The Polarizing Effect of Social Media {And Why I'm Over It}


I recently took a little over a month off social media. I didn’t plan it, didn’t post some cute “farewell” picture, I just…left. The first and foremost reason for this was because I was going on a long road trip with my now fiancé, and I just wanted to be. Not photo our days or feel the need to show anyone what we were doing. Just be. Turns out, this was only one of the many reasons I needed this break.

As actors, we’re often told we have to maintain a social media presence for a litany of reasons. Casting may what to see what you look like in real life! Indie films often prefer actors with followers! Maintain your fan base! Fuck it’s exhausting. If you listened to this podcast with manager David Dean, you heard it from the rep's mouth, it’s really not that important.

I do, however, think it’s fun! Posting and checking out others has always been innocently fun for me. I have always been a big Instagram fan, I had it from its inception way back in the day. But lately, I have been finding myself holding my phone with IG open and scrolling, completely mindlessly, having no recollection of even opening the app. It’s like driving home from work and not remembering the drive. I was completely unaware my go-to finger movements on my phone had become so intrinsic. That’s terrifying to me. I spend a lot of money, time, and energy trying to be all “in the moment” and “present” and yet here I am on a daily basis mindlessly scrolling. Gross.

And until I took my break, I hadn’t realized the thing that was the biggest learning lesson in this whole experience: I am polarized by influences on a daily basis. I’m sure it’s different for everyone, but let's take for example my biggest follow categories, which are health/fitness, and meals/recipes. I enjoy all these things and have always been passionate about them. Yes, I spoke in this article about my struggles with “diet” and in this one about “fitness”, but I love them nonetheless. I remember this book I made when I was 12. It was a square spiral notebook I filled with cut outs of recipes, meal plans, portion sizes, advice, and workouts of all kinds. I don’t think I ever did them to be honest, but something about participating in the creation of this “book” made me feel healthier. I became obsessed with diet and fitness, not in an unhealthy way, I just loved how it made me feel like I was in a club with other fit-minded people. But I always made it my own, even if it meant making my own “book”. However. I have been, as of late, at a standstill in my own personal health journey. I have done all the types of eating and counting, all the classes and styles of boutique and big box fitness. I know a LOT about this business. And yet, I have found myself staring at an open refrigerator totally confused. Or standing in the middle of the gym floor completely stuck. I have inundated myself with so many messages on a daily basis that I am completely polarized about my own needs and my own body. And the scariest part is, I didn’t even know it until I stopped scrolling for a few weeks.
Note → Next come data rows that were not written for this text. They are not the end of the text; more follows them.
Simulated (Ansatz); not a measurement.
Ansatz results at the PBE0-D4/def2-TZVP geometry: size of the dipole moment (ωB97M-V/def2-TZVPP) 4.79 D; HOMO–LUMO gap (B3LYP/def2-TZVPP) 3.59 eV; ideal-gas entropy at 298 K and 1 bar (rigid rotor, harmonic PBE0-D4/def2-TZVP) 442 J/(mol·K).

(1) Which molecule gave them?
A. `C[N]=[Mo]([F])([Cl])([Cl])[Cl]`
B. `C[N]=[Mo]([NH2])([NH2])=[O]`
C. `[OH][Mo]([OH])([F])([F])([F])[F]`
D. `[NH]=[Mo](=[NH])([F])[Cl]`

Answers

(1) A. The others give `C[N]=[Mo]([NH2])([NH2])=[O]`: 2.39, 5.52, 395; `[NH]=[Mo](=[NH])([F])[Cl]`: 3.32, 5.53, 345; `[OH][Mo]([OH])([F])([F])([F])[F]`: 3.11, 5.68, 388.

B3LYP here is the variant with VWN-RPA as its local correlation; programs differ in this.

Until that long break from posting and sharing, I did not realize the impression the habits and choices of other people had been making on me. Some examples include: one IG influencer I love and respect doesn’t eat carbs in the evening…but what about a sweet potato? Does eating a sandwich make me an irresponsible member of the fitness community? Another loves to lift weights a lot…but I have learned my body doesn’t respond in a camera-friendly way to this type of regimen. Do I have to choose health or my job? Some say you need to eat certain macros but only do high intensity cardio…except that I have a history of disordered eating and eating by numbers followed by super intense workouts sends me right back into the bad place. Oh and if you don’t intermittent fast, you’re the biggest idiot there is…but what if you’re not a blogger and you work 3 jobs and have to fit in a workout? Why aren’t you allowed to be fed anymore?!

You see where I am going with this. I have inadvertently absorbed the ideas of others, even though all these ideas are like pieces to completely separate puzzles, and I am trying to make them all fit on a daily basis. Going Whether it’s food and fitness or how you’re supposed to have a photo-friendly house with a meditation cushion ready at all times, this is all total bullshit. I haven’t felt this kind of pressure and comparison since…oh, I dunno…the last network callback waiting room I was in?

Only by going without these influences for a few weeks did I realize a weight had been lifted off my shoulders. I report to no one but myself, I alone know exactly what I need. Once it clicked that this was intertwined with my lack of social scrolling, I had to make a game plan to stop this nonsense. Our day to day lives (especially for my actors out there) are already full of “you should be” and “have you tried”. And always too much comparison.

So here’s what I plan to do. As I normalize after my “mental health social media vacation”, I’m going to put a lot of accounts on mute. And unfollow some others. And most importantly, be very aware of when I am choosing to ingest other people’s ideas. I have implemented Buffer (a socials posting app) to help keep me from scrolling, and have set a plan of sorts in place as my go-to intention when I want to open the app out of boredom: I text someone instead. I sounds so simple, I know. But this has already led to some very happy moments and even a planned trip. So much better than knowing what everyone is eating for dinner tonight. Everyone has a right to try on a new lifestyle, habit, or idea and share the (edited) photo of them doing it! Just don’t expect me to follow along.